I'd like to run an auto-formatting tool (e.g. Prettier, go fmt, clang-format, terraform fmt ...) on all commits in a branch. I could manually edit each commit in the branch using an interactive rebase (git rebase -i) but that is quite tedious if there are a lot of commits on the branch.
How do I automatically apply the auto-formatting to each commit in the branch?
You can use git rebase --exec like so:
git rebase \
--strategy-option=theirs \
--exec '<formatting/linting command here>; git add --update; git commit --amend --no-edit' <base branch, e.g. "main" or "master">
Using multiple --exec flags is mostly not workable as every --exec needs to run both git add and git commit for it to apply and not stop the rebase. To see the effect of the --exec flag pass --interactive (or -i for short) and you'll see the interactive rebase that it's doing under the hood (and shows why multiline strings in --exec are not allowed).

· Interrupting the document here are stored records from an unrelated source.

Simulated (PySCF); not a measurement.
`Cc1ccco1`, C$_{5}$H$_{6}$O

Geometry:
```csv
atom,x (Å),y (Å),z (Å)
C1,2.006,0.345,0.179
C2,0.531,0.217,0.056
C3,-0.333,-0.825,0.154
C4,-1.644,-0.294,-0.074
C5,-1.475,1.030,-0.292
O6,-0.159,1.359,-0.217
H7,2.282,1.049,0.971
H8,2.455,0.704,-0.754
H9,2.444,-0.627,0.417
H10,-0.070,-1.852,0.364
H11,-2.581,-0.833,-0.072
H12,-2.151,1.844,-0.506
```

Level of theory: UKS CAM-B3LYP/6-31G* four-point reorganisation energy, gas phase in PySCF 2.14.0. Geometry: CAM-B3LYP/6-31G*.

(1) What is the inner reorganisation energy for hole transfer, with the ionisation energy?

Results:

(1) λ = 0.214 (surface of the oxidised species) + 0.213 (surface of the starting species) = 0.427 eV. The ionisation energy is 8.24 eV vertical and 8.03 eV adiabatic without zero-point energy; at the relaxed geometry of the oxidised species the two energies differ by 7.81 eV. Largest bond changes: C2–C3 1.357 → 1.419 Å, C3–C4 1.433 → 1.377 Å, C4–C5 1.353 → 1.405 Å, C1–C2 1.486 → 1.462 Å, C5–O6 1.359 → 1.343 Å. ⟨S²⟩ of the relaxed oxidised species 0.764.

Source: https://blog.scottlogic.com/2019/03/04/retroactively-applying-prettier-to-existing-branches.html
Note: This is also possible using git filter-branch --tree-filter but that command is now discouraged and produces a warning when invoked on the command-line. The suggested alternative git-repo-filter cannot do this directly, but contains an example lint-history-command which is able to do this.